SAVORY BREAD PUDDING BAKED IN A RED KURI SQUASH – adapted from Dorie Greenspan’s recipe for “A Rough Recipe for a Really Good Pumpkin”
Well that’s a dumbass name – mine, not Dorie’s. Definitely needs some work. Open to suggestions.
Serves 6-8
1 small red kuri squash (mine was 1 ½ pounds) but a kabocha or even a sugar pumpkin would work
half of a small stale baguette, cut into ½” chunks
4 ounces of Gruyere cut into ¼” chunks (other cheeses like cheddar or goat would work too)
2 garlic cloves, peeled and minced
about ½ cup heavy cream
about ¼ cup chicken stock
1 teaspoon fresh thyme, woody stems discarded
pinch of cayenne
Salt and freshly ground black pepper
- Place a rack in the lower third of the oven and preheat to 350°F.

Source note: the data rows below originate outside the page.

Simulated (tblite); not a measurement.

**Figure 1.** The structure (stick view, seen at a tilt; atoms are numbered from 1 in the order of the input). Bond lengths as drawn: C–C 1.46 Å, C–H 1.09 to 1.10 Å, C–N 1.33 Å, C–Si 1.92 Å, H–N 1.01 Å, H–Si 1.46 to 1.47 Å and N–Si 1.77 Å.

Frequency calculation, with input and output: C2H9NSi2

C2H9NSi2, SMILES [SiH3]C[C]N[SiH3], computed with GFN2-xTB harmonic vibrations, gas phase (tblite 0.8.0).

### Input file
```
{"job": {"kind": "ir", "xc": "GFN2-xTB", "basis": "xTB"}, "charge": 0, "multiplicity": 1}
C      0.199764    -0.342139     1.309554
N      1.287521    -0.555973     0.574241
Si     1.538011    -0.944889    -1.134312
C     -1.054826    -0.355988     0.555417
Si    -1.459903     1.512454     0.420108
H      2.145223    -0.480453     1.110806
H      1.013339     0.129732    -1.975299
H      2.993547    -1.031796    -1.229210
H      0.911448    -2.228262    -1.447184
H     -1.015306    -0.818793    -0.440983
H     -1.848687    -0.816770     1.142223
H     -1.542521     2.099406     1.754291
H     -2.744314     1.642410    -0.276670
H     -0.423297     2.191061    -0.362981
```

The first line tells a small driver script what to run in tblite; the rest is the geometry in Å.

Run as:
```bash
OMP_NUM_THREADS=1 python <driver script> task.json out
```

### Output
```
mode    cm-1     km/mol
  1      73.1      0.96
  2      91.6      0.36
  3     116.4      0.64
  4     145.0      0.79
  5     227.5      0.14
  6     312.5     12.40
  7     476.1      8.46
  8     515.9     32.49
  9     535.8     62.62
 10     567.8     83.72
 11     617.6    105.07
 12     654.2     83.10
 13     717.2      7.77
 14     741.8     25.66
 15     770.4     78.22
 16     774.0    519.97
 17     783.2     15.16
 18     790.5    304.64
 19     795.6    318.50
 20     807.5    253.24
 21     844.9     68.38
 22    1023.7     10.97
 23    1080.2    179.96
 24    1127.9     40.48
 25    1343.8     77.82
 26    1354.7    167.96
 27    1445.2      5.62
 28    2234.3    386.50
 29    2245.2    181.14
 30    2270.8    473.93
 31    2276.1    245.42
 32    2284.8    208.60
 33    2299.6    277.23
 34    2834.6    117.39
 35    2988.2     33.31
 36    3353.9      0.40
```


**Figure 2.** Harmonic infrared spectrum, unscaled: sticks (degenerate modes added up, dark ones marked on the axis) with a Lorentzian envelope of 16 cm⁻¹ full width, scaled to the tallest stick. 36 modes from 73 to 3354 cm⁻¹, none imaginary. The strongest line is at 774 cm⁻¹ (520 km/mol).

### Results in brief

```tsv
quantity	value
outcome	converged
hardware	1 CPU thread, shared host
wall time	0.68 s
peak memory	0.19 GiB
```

- Line a sheet pan with parchment paper or foil and set aside. (Dorie said sometimes her pumpkin collapsed during baking but that didn’t happen to me. If you’re worried, bake it in a pot or Dutch oven but keep in mind you can’t really get the thing out again.)
- With a sharp knife, whack the top of the squash off and scoop out all the seeds and strings. You know, the guts. (If you’re so inclined, separate the seeds and roast them in a hot oven until toasty. Otherwise, discard the guts.)
- Season the inside with salt and pepper and place on the prepared sheet pan.
- Layer the goodies inside the squash, seasoning in between with the salt, pepper and thyme. So layer the bread, cheese, garlic, salt, pepper, thyme and get the pinch of cayenne in there somewhere. Do this a few times until the squash is full. Really pack it in there.
- Pour the cream and chicken stock on top of the layered bread. Adjust as needed – add more filling ingredients or more liquid depending on the size of your squash. Per Dorie – you don’t want the ingredients to swim in liquid but you want to make sure they’re well moistened.
- Put the squash top back on and bake for about 1 ½ hours until the filling bubbles and the squash flesh is tender when pierced with the tip of a knife.
- There are two options for serving. Right away, when it’s hot and bubbly, scoop out servings of the bread pudding including some of the squash. Or you can let it cool and cut into wedges as I did. Anyway you slice it, it will be delicious.
I have to admit as much as we all know I dislike squash this recipe actually sounds tasty. But knowing me…I’ll eat the guts and pitch the squash.